Meanwhile in the commons the SNP railed against a vote on NHS funding in England which they were barred from voting on amid increasing frustration from the nationalists as they seek to hold a second independence referendum.

Here are the day's events as they happened:

Heathrow expansion depends on ‘conditions’, says Tory MP

Our correspondent Jon Sharman is at the COP26 climate summit launch event at the Science Museum, and he has been speaking to Tory MP Theresa Villiers about Heathrow expansion.

“Parliament has given outline planning permission for Heathrow expansion and now it’s for the promoters of the scheme to demonstrate that they can meet the really tough environmental conditions,” she told The Independent.

“If they can’t deliver on the conditions, obviously the future of the project is in question.

“But parliament has voted on it.”

Adam Forrest4 February 2020 10:19

‘Boris has proved himself a slippery fish’ say XR protesters

Extinction Rebellion protesters outside the Science Museum expressed scepticism about the prime minister tackling climate emergency.

James Westcott, 40, said of the pledge to ban diesel cars by 2035: “It’s way too late. We’re already choking and dying in London. I can’t believe he would boast about being early on something that’s so late.

“Diesel feels primitive. I don’t hold out much hope for anything he says,” he told our correspondent Jon Sharman.

Verity Lancaster, 21, said she did not trust the PM in climate change and, echoing Claire O’Neill’s words on the subject earlier on Tuesday, said: “Boris has proved himself to be such a slippery fish, it doesn’t matter if you get it in writing – he’s going to lose the piece of paper.”

Adam Forrest4 February 2020 10:25

Climate change evidence ‘now overwhelming’, says PM

Boris Johnson told at a reception at the Science Museum: “We’ve put so much CO2 in the atmosphere collectively that the entire planet is swaddled in a tea cosy of the stuff.

“It’s now predicted, unless we take urgent action, to get 3C hotter, and in the hurricanes and the bushfires and melting of the ice caps and the acidification of the oceans, the evidence is now overwhelming.

“The phenomenon of global warming is taking its toll on the most vulnerable populations around the planet,” he said, adding the UK had committed to £11.6bn to tackling climate change around the world. “We know as a country, as a society, as a planet, as a species, we must now act.”

Johnson also said that efforts to tackle nature should be linked to climate change.

The prime minister did not take questions after his address and was spirited away by security staff.

In answer to a shouted question asking how he would ensure COP26 would not be a “disaster” like previous conferences, he said: “It’s going to be great.”

Asked why he had sacked Claire O’Neill as head of COP26, the prime minister did not respond.

Adam Forrest4 February 2020 10:35

Attenborough says Glasgow COP26 summit ‘extremely important’

Sir David Attenborough has been speaking to assembled guests at the COP26 launch event at the Science Museum.

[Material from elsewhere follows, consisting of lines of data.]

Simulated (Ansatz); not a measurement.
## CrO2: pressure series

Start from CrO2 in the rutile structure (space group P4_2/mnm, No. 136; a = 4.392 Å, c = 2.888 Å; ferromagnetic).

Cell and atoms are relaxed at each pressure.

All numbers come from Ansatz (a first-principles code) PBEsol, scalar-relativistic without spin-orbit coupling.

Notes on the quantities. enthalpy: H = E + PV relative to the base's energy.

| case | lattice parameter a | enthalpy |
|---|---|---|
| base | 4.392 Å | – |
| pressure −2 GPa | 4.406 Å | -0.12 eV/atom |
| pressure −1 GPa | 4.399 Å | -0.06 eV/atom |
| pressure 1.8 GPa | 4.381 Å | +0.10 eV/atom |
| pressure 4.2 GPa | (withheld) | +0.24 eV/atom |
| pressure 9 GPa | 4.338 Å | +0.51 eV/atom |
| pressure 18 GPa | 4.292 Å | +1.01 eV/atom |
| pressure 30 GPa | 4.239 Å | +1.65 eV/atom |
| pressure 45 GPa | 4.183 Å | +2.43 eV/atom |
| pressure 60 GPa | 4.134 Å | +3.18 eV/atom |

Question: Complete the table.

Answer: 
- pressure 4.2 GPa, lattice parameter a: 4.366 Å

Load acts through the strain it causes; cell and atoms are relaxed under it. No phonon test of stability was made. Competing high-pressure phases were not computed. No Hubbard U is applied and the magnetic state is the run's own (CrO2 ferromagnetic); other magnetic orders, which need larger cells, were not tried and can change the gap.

“We all know the dangers, we all know the potential catastrophe,” he said of the scale of the climate emergency.

After Paris in 2015 there was a “sense of euphoria”, he said, but “it’s now up to us to put before the nations of the world what’s to be done”.

Sir David praised the government’s promise that 2020 would be a year of action on global warming, adding: “It’s a huge encouragement for those of us who’ve been worrying about this problem for a very long time.”

“It’s now up to us to put before the nations of the world what has to be done. We don’t need to emphasise to them or to you the longer we leave it, not doing things but going on talking about it, the worse it’s going to get. And in the end unless we do something, it becomes insoluble.”

“Unless we do something, it becomes insoluble. That’s why Glasgow is extremely important.”

Sir David Attenborough (Getty) 

Adam Forrest4 February 2020 10:45

Australia-style trade with EU is ‘hardest of hard Brexits’

Our associate editor Sean O’Grady has taken a look at what Boris Johnson means with his reference to a potential trading relationship with the EU “more like Australia’s”.

He think it amounts to little more than “an agreement to work through the World Trade Organisation for a multilateral global reduction of barrier to trade.

“It is not free trade agreement, or a treaty, or legally binding, or anything like it. If transposed to the UK, it would mean the hardest of hard Brexits.”

Read more here:

Adam Forrest4 February 2020 11:09

UK gets ‘wonderful warm welcome’ at WTO

Julian Braithwaite, the UK representative to the World Trade Organisation, tweeted after his first meeting at the body since Brexit – taking a seat separately from former EU colleagues.

“A wonderful warm welcome as we move to our seat next to the US in the WTO.

“The Americans are some of the toughest negotiators in the world. But the bonds run deep.”

Adam Forrest4 February 2020 11:25

No 10 declines to respond to ex-Tory minister’s claims

Boris Johnson’s official spokesman declined to respond to Claire Perry O’Neill’s claim that the prime minister had admitted that he “doesn’t get” climate change.

“I have no intention of responding to anything Claire Perry has said beyond thanking her for her work,” said the spokesman.

Asked whether Johnson was considering switching the COP venue away from Scotland, the spokesman replied: “It’s always been the intention to hold this event in Glasgow.”

He added: “It’s a UK government event paid for by the UK government. There is nothing uncommon about requests being made for funding in relation to policing events of this kind.”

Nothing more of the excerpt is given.